Hamnet

Maggie O'Farrell

Fiction 2020 | 305 pages

four-hearts

Pardon me if this is too much information, but I am going to share a "hint" for reading this book.  There are two timelines, but, IMHO, the author does not distinguish them very well in the beginning chapters.  The primary timeline is the story of the twins Hamnet and Judith, 11 years old, their older sister Susanna, their mother, Agnes, and their father.  The year is 1593.

The second timeline occurs 15 years earlier and revolves around Agnes meeting and marrying her husband, the Latin tutor and glover's son.  Agnes's brother Bartholomew plays a major role, and there are other siblings and extended family members.

O'Farrell never names Agnes's husband, but in the last few pages we become clear that he is in fact William Shakespeare.  Why she does not name him, I don't know ... it seems this sense of mystery is part of her style.  This ambiguity is confusing and stilted. (If you hear that Hamnet is about Shakespeare writing Hamlet, as I did, take that with a grain of salt.  That happens in the last 20 pages.  Hamnet is, however, a story about what might have led up to that historic literary event.)

The primary story considers two families, Agnes's, and the family of the man she marries. The relationships are intricate and many.  We gain deep insight into Agnes herself, who is the star of this tale, and the twins.  We also achieve significant glimpses of her husband and of her powerful and strong brother, Bartholomew.  A disappointment is how shallowly the author creates the character of the twins' older sister, Susanna.

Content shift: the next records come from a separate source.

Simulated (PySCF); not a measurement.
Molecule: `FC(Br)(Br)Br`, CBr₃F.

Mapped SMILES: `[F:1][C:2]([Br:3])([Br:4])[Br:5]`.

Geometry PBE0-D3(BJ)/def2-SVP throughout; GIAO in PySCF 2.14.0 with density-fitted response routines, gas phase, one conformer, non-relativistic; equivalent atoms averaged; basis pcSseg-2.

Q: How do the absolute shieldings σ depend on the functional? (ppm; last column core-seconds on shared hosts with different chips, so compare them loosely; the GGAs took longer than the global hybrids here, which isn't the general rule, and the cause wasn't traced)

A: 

Agnes, as well as her twins, Hamnet and Judith, have paranormal powers. Agnes can see the heart of a person, and glimpses of their future, by holding tight to their hand between the thumb and forefinger. Hamnet and Judith are so bonded from their time together sharing a uterus to the present day, that they can be confused, one for the other, and they are capable of assuming each other's emotions, sensibilities, desires, and yes, even their lives.

This is an engrossing and intellectually smart story, with a view of the times, the Black Plague, and the interesting twist of a little paranormal behavior.  I recommend this Casting Crew June Book Club read.  Thank you for suggesting it, Bev.